Intractable Yugoslav ethnic strife highlights European disarray

August 07, 1991|By Richard O'Mara | Richard O'Mara,London Bureau of The Sun

LONDON -- The European Community seems crippled over Yugoslavia as the gap becomes more apparent between what it wants to see happen there and what it can do.

The community's members are not together, and that more than anything else limits their options.

This was never more evident than yesterday, when the foreign ministers of the community emerged from an emergency meeting in The Hague and called on virtually every other country in the world -- through the United Nations and the Conference on Security and Cooperation in Europe -- to help them find a way to prevent the fighting in Yugoslavia from blowing up into a full-scale civil war.

The ministers agreed to ask the Western European Union to look into ways to bring about and preserve a cease-fire in Yugoslavia. The WEU, an interstate agency outside NATO and the EC,

designed to coordinate military activities of the European countries, is expected to meet here today.

There had been talk of a European military force for Yugoslavia, stimulated mainly by French Foreign Minister Roland Dumas. No decision was taken by the European Community ministers on such a force.

Germany, for its part, has urged economic sanctions against Serbia. Foreign Minister Hans-Dietrich Genscher said that Serbia clearly bore responsibility" for the continuing violence. EC aid to Yugoslavia -- well over $1 billion -- has already been suspended.

But Germany itself is constitutionally barred from participating in any kind of European "interposition force," as Mr. Dumas calls it, in Yugoslavia.

will not take part in any such planning, if it occurs," German Defense Minister Gerhard Stoltenberg said in Bonn yesterday.

France and Germany are also not in accord on a diplomatic approach to Yugoslavia, despite the surface unity of yesterday's meeting.

France wants to keep Yugoslavia together. Germany favors recognizing the republics of Croatia and Slovenia, which declared independence June 25.

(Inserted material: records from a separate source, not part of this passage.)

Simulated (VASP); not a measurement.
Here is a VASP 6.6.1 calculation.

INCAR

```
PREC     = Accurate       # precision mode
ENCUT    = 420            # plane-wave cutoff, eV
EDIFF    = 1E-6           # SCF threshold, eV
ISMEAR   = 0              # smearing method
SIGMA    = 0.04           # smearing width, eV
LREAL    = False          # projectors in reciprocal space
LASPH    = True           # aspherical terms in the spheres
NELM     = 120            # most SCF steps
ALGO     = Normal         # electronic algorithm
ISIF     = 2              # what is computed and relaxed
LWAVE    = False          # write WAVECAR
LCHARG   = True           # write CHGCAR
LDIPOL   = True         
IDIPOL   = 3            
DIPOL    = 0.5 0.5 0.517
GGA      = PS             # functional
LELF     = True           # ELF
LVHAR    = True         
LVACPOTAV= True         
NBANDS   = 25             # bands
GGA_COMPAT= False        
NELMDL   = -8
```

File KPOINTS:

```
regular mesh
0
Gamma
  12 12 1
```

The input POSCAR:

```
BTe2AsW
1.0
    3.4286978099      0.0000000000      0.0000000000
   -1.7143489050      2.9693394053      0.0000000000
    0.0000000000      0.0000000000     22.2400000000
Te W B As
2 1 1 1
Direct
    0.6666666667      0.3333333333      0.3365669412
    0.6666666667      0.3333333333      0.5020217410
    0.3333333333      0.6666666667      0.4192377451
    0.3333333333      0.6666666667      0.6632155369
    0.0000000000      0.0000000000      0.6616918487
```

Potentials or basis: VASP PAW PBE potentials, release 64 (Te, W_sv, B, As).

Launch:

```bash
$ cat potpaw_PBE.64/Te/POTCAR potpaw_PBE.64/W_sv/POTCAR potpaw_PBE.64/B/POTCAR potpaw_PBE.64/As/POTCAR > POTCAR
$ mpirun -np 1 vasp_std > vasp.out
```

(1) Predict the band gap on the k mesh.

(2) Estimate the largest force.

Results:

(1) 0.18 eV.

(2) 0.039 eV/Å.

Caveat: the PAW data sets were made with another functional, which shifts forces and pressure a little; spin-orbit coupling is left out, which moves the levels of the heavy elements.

The Germans also seem determined to place the full blame for the fighting, which so far has killed 300 people, on Serbia and its leader, Slobodan Milosevic.

Britain, with its forces deeply entrenched in Northern Ireland, seems the most reluctant among the EC countries to get involved militarily in Yugoslavia. Douglas Hogg, Britain's deputy foreign minister, said yesterday, "We can't impose peace by military force. That is just not practical."

The Netherlands and Portugal support the British position.

The ministers called on the Yugoslav federal presidency to organize a peace conference.

But fighting continued in Croatia yesterday, despite a report of a cease-fire from the Yugoslavian news agency, Tanjug.

The EC's frustration and division over Yugoslavia grow out of the failure of its previous efforts at peacemaking and the tacit acknowledgment of some of its members that there is no legal basis, or precedent, for acting with military force in Yugoslavia.

This is all weighed against Europe's natural desire to prevent a blood bath in its own backyard, and its historical memory of purely regional crises dragging the whole continent into all-out conflagration. Not the least of these was World War I, ignited by the assassination of an Austrian archduke by a Serbian nationalist.

"There is nothing effectively that Europe can do directly to ensure that Yugoslavia stays together or not," said Robert Skidelsky, professor of political economy at the University of Warwick in Coventry.

"It has no basis for intervention as yet. Yugoslavia is not threatening its neighbors. Its internal disputes are not yet spilling over into its neighboring countries."

Mr. Skidelsky sees events in Yugoslavia as another consequence of the withdrawal of Communist dictatorial control over the whole region east of former West Germany, an outbreak similar to that between Armenians and Azerbaijanis in the Soviet Union, the continuing animosities between Slovaks and Czechs in Czechoslovakia, and others.

"It has always been a problem in Eastern Europe. Either you had a situation where one big power established an empire over the region and kept all national animosities under control, or you had a never-ending ethnic and religious strife."

Finding a legitimate and workable basis for national unity has always been a problem, he said.

"Many of the European states have been founded on the basis of a greater something taking over all the rest. If you want to unravel that, Italy was based on a Greater Savoy, Germany on a Greater Prussia, and in that sense it was always some major component that actually colonized the rest." Russia did it, he said. Even Britain.

"If you castigate these greater states," he asked, "what then is the basis for unity?"

At the outset of the Yugoslav violence, some European diplomats were under the impression that the political unity developed in the European Community during the Persian Gulf war could be reconstituted to deal with Yugoslavia, clearly a closer and more important crisis for Europe.

But those expectations collided with two unforeseen factors: the recognition that Yugoslavia's problem is still internal and the inability of the 12 EC countries to arrive at a solid consensus over whether they wanted to keep the country together or recognize its constituent parts.

"In the gulf it was a clear sort of case of one state invading another," said Mr. Skidelsky. "This is an internal conflict. Grounds for the intervention in the domestic affairs of another state would have to be established," he said.

In fact, the EC ministers, in reproving Yugoslavia yesterday, revealed what it was that caused their own inaction: "The community strongly condemns the continuing use of force and attempts of any republic to impose by force solutions on other republics."